It’s a sideline solo project, mind. The morning he talks about his record for the very first time, he still has to leave for a rehearsal down the road by an acclaimed Oxford-based band, named Radiohead, for whom Selway has drummed immaculately and imaginatively for the last 20 years. And with the admission, “It’s a cardinal sin for drummers to come in to rehearsals with the comment ‘I’ve got this song’!” he knows the time has come for his songs, put on ice when drumming took over in his late teens, to emerge into the light.

Listeners to Familial will immediately recognize the ring of absolute truth, melodies and words fired by emotions, and not a whiff of dilettante posturing. In truth, what truly ignited Selway’s efforts to record wasn’t Britain’s political transformation but the loss of his mother in 2006. “It was one of those watershed moments that shake everything up, and you get a greater sense of urgency on what you want to do in life,” he says.
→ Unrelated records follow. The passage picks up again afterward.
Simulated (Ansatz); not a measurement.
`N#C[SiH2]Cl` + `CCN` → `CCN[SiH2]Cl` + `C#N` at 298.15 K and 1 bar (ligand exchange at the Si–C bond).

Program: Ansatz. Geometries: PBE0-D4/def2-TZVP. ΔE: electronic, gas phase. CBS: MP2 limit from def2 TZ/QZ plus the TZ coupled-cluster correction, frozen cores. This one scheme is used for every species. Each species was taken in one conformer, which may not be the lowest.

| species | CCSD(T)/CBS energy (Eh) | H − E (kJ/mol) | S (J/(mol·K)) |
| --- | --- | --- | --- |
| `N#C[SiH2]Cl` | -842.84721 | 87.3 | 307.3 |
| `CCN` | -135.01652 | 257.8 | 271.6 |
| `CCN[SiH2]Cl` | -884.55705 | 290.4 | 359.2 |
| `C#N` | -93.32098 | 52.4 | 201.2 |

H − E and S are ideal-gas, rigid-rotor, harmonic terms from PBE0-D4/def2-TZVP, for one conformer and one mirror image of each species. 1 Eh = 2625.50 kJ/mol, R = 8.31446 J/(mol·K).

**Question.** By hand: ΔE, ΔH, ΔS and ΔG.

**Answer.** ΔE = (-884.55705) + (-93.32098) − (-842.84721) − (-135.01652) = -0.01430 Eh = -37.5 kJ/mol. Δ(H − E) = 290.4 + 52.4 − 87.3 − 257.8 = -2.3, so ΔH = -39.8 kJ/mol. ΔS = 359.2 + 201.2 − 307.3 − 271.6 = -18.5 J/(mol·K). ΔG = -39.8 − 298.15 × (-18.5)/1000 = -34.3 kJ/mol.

He admits it still needed a leap in confidence for this self-confessed “bedroom noodler” to trust he could capture the emotional resonance he desired. As he notes, “going through the years with Radiohead, the bar is set a lot higher.”

This is where another acclaimed singer-songwriter enters the frame. In 2001, Neil Finn (of Crowded House, Finn Brothers, and solo fame) organized an impromptu gathering of talent—including Johnny Marr (The Smiths), Eddie Vedder (Pearl Jam), Lisa Germano, former Soul Coughing bassist Sebastian Steinberg, and Radiohead’s Ed O’Brien and Philip—in aid of charity. The resulting live album 7 Worlds Collide was credited to Neil Finn and Friends, but when he revived the project in 2008 under the 7 Worlds Collide name, the singing/songwriting was divided among the ranks, which now included four members of Wilco.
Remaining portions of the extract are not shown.